It’s a behaviour thing…
Usually behind non-working relationships are a set of behaviours that are just not hitting the mark. It is the things people say and do that make it hard, or easy, for us to work well with them and vice versa. These behaviours hold a real clue to turning non-working into working relationships. If we can just get adjust our behaviours to get them working for each other. But many managers don’t deal in behaviours, preferring instead the currency of labels, such as ‘unprofessional’, ‘hard working’ or ‘poor attitude’ for example. Once these labels have been applied, and become the way we see our colleagues, they almost pre-ordain the nature of our working relationships. It is hard to have a good working relationship with someone who we have already labeled as ‘unprofessional’.
So where do these labels come from? What evidence are they based on? Often managers struggle to answer these questions with any specifics and have to learn how to track back from a label to the specific behaviours that have ‘created’ it. Let’s take for example the label ‘bad attitude’. What kind of behaviours might lead that label to be created? Well, here are some common ones: arriving late for work, leaving early, missing meetings, keeping quiet in meetings, being over bearing in meetings, responding with negative comments about ideas and proposals, checking mobiles during meetings, not making eye contact, talking loudly on the phone, tapping, clicking, sneering, shrugging, frowning…and the list goes on…
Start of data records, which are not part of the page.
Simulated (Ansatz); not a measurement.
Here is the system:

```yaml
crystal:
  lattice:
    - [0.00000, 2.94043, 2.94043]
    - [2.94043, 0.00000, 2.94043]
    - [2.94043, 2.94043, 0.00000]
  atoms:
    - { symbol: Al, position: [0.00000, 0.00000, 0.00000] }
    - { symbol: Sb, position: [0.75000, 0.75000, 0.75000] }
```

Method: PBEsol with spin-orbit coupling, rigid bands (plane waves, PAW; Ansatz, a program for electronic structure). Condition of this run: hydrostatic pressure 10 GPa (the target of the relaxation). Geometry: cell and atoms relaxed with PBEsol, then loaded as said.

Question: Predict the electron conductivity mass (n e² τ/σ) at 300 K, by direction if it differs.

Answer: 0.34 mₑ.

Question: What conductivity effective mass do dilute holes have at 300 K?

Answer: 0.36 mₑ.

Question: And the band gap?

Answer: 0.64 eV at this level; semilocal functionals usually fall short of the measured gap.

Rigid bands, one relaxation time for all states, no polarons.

These behaviours that drive the labels are managerial gold dust. If we can observe them, describe them and their impacts, and feed them back in a way that is fast, safe and actionable then we can start to encourage more of the behaviours that create value and less of the behaviours that destroy it.
It’s a time thing…
Building good working relationships takes time courage. Time for high quality communication. Talking and listening about goals, hopes, frustrations and fears. Time to build trust and respect. Time to explore what’s working and what’s not and to demonstrate a real commitment to building a relationship that works. I am a big advocate of regular 121s. Up to half an hour every week just to talk, listen, plan, provide feedback and support. As long as you have a sensible span of control, say up to 15 direct reports, these 121s if managed well will save you a lot of time. I will be teaching The Basics of Effective 121s in a workshop later in the year.
It’s a courage thing…
Above all to building working relationships takes courage. You have to be prepared to face up to the issue and be prepared to both work on your own behaviour and exert your influence over the behaviour of others.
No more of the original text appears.